The members of Converge are some of the busiest in heavy music, with Umbra Vitae‘s ‘Shadow Of Life’ the latest to spring from their apparently endless well of savage creativity.
It would be doing the band a slight disservice to compare them too heavily to Converge, however, given the inclusion of Jacob Bannon on vocals combined with Kurt Ballou‘s production, at times it can be hard not to think of the incredible work that band has produced over the last three decades.
Dissonant guitars, drums, the sound of shattering glass, Bannon‘s infernal vocals; all are synonymous with the heaviest side of Converge‘s ouvre, which means, at times, Umbra Vitae‘s approach can feel decidedly similar to the sound and vision of its more famous brother.
Bannon‘s unmistakeable scream is one of the finest in heavy music, and his presence looms largest over ‘Shadow Of Life’. On vocal highlight and lead single, ‘Mantra Of Madness’, he fully commits to the bear-like ruthlessness of his technique, as well as slurring demonically during a brief but unsettling call-and-response section.
Atop his vocals, Bannon‘s lyrics and general aesthetic vision are once again impressive and distinct. He has a poet’s sensibility, and unleashes it here once again; “Fear is the fossil of primal logic / The great suppressor of true progress,” howls ‘Fear Is A Fossil’; “Destroy the ego, radiate love / Carve out a purpose where there was none,” urges ‘Return To Zero’. His lyrical fascinations with calm and ascension show up frequently, and, as ever, they make an intriguing contrast to the savage heaviness of the music.

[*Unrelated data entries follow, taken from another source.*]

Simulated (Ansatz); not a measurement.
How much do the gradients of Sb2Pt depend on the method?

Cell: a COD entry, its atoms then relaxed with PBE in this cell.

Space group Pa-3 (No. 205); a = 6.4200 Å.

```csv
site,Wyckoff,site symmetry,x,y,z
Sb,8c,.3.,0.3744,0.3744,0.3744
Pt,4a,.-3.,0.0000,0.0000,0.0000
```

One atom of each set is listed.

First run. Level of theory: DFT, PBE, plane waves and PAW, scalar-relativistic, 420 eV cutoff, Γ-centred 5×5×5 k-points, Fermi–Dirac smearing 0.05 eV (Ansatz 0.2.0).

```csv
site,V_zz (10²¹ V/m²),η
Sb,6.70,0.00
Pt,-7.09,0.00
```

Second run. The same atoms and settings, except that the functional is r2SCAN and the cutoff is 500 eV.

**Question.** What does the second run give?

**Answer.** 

Guitarists Mike Mckenzie (The Red Chord) and Sean Martin (ex-Hatebreed) do solid jobs with the adrenaline-surging, tremolo-picked riffs. ‘Intimate Inferno’ contains some solidly evil moments, as well as a back-half loaded with atmospheric leads. ‘Blood Blossom’ plays out similarly too, and ends with a well-executed traditional death metal solo.
Bassist Greg Weeks (The Red Chord) and drummer Jon Rice (ex-Job For A Cowboy) provide a competent rhythm section, with Rice‘s blasts and rapid-fire fills in particular hitting the extreme metal heights that the band are striving for. All round, ‘Shadow Of Life’ is well envisioned and well executed.
Yet, something feels missing. Perhaps it’s down to the knowledge that Umbra Vitae‘s various members have produced greater work in their respective pasts. That’s not just a reference to Bannon and Ballou; The Red Chord are one of the finest modern death metal bands, and each member boasts an impeccable CV.
The album just never quite achieves a distinguished sense of individuality. The relentlessness of the songwriting starts to become wearisome around its midpoint, and, although it admittedly picks up towards the end where the songs expand a little, there’s not a lot of tonal, or textural nuance for a large portion of its runtime.
‘Shadow Of Life’ delivers the requisite brutality, just without the lasting impact. It’s an interesting enough footnote in the careers of its members, but it never truly lands with the searing force of some of their finest hours.